Open wapsi opened 4 months ago
Thanks for trying it out. I suspect you're correct in the benchmarking with it using as many resources as it can get its hands on. The case where I was using it involved a single server that sole job was scanning a network for PANs so resource monitoring wasn't a high priority at the time.
From memory, it uses mmap to handle file contents, so I'd say that chunk-reading the file would be a good option to reduce the memory usage without affecting performance too much. There may be some chunk edge overlap necessary for the digit grouping to work correctly, but I can't imagine that being a blocker.
Hmm, just looking at the source it does appear to be already chunking the file reads into 1Mb sections:
file_buffer = mm.read(1024**2)
if not file_buffer:
break
So it may be a case of the application not releasing memory. I'll take a look and see if there's gains somewhere.
Ah, good point. Maybe it's about releasing the used memory then, like you suggested. I noticed that when it scans a large file, it increases the memory footprint while it's reading the file, and after it moves to the next file, it releases the used memory for the finished file.

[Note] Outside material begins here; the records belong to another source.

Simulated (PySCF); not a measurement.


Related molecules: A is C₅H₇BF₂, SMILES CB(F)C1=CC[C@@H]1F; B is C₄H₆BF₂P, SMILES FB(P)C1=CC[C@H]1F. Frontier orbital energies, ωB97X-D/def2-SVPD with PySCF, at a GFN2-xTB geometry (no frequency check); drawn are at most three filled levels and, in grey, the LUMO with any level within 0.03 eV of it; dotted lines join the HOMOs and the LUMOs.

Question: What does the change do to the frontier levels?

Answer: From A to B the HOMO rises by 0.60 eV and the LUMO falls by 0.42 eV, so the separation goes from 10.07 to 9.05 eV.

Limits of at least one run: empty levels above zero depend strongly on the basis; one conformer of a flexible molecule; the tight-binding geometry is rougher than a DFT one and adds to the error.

Pantastic seems to be a fantasic piece of software! But I benchmarked it a little bit, and noticed that if it's scanning some very large file(s) (like 10GB+) the Python process uses RAM as much as the file size is. Is that correct, or did I misanalyze it?
I think it would more efficient, if it reads the file in 128KB to 100MB chunks (maybe that could be even configurable parameter), instead of reading the whole file in RAM at once. Or if it does that chunk based reading already, maybe it should free up the used memory immediately after it has scanned that particular chunk (before reading the next one). Of course, in that case, some last bytes from the previous chunk need to remain in the RAM if the PAN is split between two chunks.